Obviously, Wilder was not happy. As a fierce competitor, he wanted to fight the best there is to offer. He made it painfully clear that Stiverne was just out of his league.
What boxing needs is a superstar. Someone who brings excitement to the casual fan. Wilder is slowly becoming that guy as fans at the Barclays Center in New York roared in approval of the carnage that was left in the ring.
With three knockdowns in the first round, Wilder showed a lot of the athleticism and power that very few fighters have shown currently in the division. His usage of the jab, which snaps as if he’s a welterweight, was his primary mode of offense in the first two minutes of the round until he connected with a huge right that dropped Stiverne.
Stiverne never recovered.
Wilder now has his sights on one goal: unification of the title. There is one fight that Wilder and fight fans alike want—a unification showdown with undefeated British fan favorite Anthony Joshua. Joshua is undefeated himself at 20-0 with a 100 percent knockout percentage and 20 KO’s under his two belts.
Wilder made his intentions known in the post-match interview: “I’ve been waiting on that fight for a long time now (speaking of Joshua)… I declare war upon you. Do you accept my challenge?… I’ve been waiting for a long time. I know I’m the champion, I know I’m the best. Are you up for the test?”
Hopefully the boxing gods (a.k.a. the promoters) can make this one happen early in 2018.

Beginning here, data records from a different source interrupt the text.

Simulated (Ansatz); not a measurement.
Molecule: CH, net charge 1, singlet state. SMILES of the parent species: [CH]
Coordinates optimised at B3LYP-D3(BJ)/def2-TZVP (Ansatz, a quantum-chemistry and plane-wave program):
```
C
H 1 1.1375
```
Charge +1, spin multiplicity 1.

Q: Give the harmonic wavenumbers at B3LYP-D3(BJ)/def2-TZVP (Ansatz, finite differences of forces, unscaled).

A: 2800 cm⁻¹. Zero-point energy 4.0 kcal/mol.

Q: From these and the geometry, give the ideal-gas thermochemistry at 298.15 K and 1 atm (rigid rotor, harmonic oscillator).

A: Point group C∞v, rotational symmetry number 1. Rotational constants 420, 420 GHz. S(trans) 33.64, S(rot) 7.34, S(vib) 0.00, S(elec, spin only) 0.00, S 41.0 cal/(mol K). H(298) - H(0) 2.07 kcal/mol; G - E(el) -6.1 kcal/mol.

In the undercard of Wilder’s fight, former welterweight champion Shawn Porter pummeled Adrian Granados for most of 12 rounds in a grind-em-out victory. In winning, Porter (28-2-1, 17 KOs) maintained his position as a mandatory challenger for unified world titleholder Keith Thurman.
Porter lost a close decision –115-113 on all three scorecards — while challenging Thurman in one of the best fights of 2016. But when he was denied an immediate rematch, Porter knocked out former two-time titleholder Andre Berto in the ninth round on April 22 in a final elimination fight to earn a mandatory rematch with Thurman.